DOE halts landmark offshore wind power auction on geopolitical, infra risks
The Department of Energy (DOE) has indefinitely suspended its landmark fifth round of the Green Energy Auction Program (GEA-5), dealing a temporary setback to the Philippines’ most ambitious offshore wind energy tender to date.
The DOE issued an official advisory putting all activities and proceedings under the current bidding round on hold until further notice.
Energy Undersecretary Felix William B. Fuentebella, chairperson of the GEA-Bids Evaluation and Awards Committee, stated that the pause is necessary to allow the government and relevant state agencies to thoroughly recalibrate the program's implementation parameters.
According to the agency, the decision stems from escalating global and domestic headwinds. Structurally, the department is reviewing critical regional bottlenecks, including localized port readiness, complex permitting frameworks, and the environmental and cost implications related to port development.
Externally, the government pointed to intensifying global supply chain disruptions, highlighting vulnerabilities arising from the ongoing conflict in the Middle East as a central catalyst for the freeze.
The suspension halts a competitive procurement round that was highly anticipated by international and domestic energy firms alike. Devoted exclusively to fixed-bottom offshore wind technology, the GEA-5 round intended to award a massive 3,300 megawatts of renewable energy capacity, targeting a commercial delivery timeline between 2028 and 2030.
The suspension comes shortly after nine prominent developers successfully advanced to the infrastructure evaluation stage, out of an original pool of 20 prospective offers that proposed to deliver a combined 9.26 gigawatts of capacity.
The Energy Regulatory Commission (ERC) earlier established a Green Energy Auction Reserve price of ₱11 per kilowatt-hour to serve as the baseline ceiling for bid offers.
Analysts noted that while the ₱11 tariff made the round financially appealing to foreign capital, real-world execution risks and the massive capital expenditures required for subsea grid integration and specialized marine infrastructure forced a policy reevaluation.
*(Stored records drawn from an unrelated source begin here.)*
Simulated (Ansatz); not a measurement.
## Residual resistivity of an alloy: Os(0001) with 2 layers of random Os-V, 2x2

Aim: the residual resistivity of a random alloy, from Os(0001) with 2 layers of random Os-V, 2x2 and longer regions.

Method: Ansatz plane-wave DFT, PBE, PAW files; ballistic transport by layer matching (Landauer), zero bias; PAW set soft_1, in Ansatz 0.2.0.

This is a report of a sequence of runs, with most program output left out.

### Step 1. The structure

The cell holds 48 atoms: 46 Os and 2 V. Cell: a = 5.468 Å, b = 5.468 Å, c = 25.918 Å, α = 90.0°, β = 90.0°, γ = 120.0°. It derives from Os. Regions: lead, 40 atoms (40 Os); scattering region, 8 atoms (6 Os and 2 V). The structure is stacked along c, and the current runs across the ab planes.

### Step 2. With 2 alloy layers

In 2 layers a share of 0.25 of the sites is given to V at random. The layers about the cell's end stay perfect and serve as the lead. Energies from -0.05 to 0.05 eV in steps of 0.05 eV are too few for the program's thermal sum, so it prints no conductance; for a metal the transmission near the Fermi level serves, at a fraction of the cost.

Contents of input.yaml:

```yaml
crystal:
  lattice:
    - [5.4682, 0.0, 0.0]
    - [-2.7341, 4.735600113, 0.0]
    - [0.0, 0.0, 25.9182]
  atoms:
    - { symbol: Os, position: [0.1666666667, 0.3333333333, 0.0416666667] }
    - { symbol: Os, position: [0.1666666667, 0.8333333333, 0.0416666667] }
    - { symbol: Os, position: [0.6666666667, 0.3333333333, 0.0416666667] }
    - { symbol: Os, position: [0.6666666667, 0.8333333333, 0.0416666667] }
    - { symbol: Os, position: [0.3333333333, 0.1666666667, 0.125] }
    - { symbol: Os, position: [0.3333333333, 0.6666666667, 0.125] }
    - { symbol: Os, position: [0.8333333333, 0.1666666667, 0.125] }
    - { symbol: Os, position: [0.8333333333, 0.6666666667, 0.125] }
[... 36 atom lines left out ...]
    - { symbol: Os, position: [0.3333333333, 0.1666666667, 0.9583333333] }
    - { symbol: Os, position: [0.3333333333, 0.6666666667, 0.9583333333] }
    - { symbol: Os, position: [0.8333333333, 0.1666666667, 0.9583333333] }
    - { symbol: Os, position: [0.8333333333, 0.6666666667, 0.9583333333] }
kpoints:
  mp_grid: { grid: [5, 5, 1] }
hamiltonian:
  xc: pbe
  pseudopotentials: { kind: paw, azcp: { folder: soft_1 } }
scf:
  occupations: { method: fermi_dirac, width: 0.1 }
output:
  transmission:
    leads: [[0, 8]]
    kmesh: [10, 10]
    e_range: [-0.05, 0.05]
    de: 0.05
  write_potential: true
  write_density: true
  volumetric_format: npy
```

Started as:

The DOE said that the pause is a defensive measure designed to safeguard market integrity rather than an abandonment of its long-term decarbonization goals.
The agency noted that the recalibration will ultimately yield a more transparent, orderly, and implementation-ready auction process by aligning requirements directly with actual domestic infrastructure capacities and modern regulatory demands.
The suspension arrives during a challenging period for the local energy sector, as the ERC simultaneously extended its nationwide freeze on collecting the ₱0.0371 per kilowatt-hour Green Energy Auction Allowance from consumer bills to mitigate inflationary pressures.
The DOE stated it will release updated regulatory guidelines, supplemental issuances, and revised bidding timelines in due course as it coordinates a whole-of-government approach to streamline the country's grid capabilities.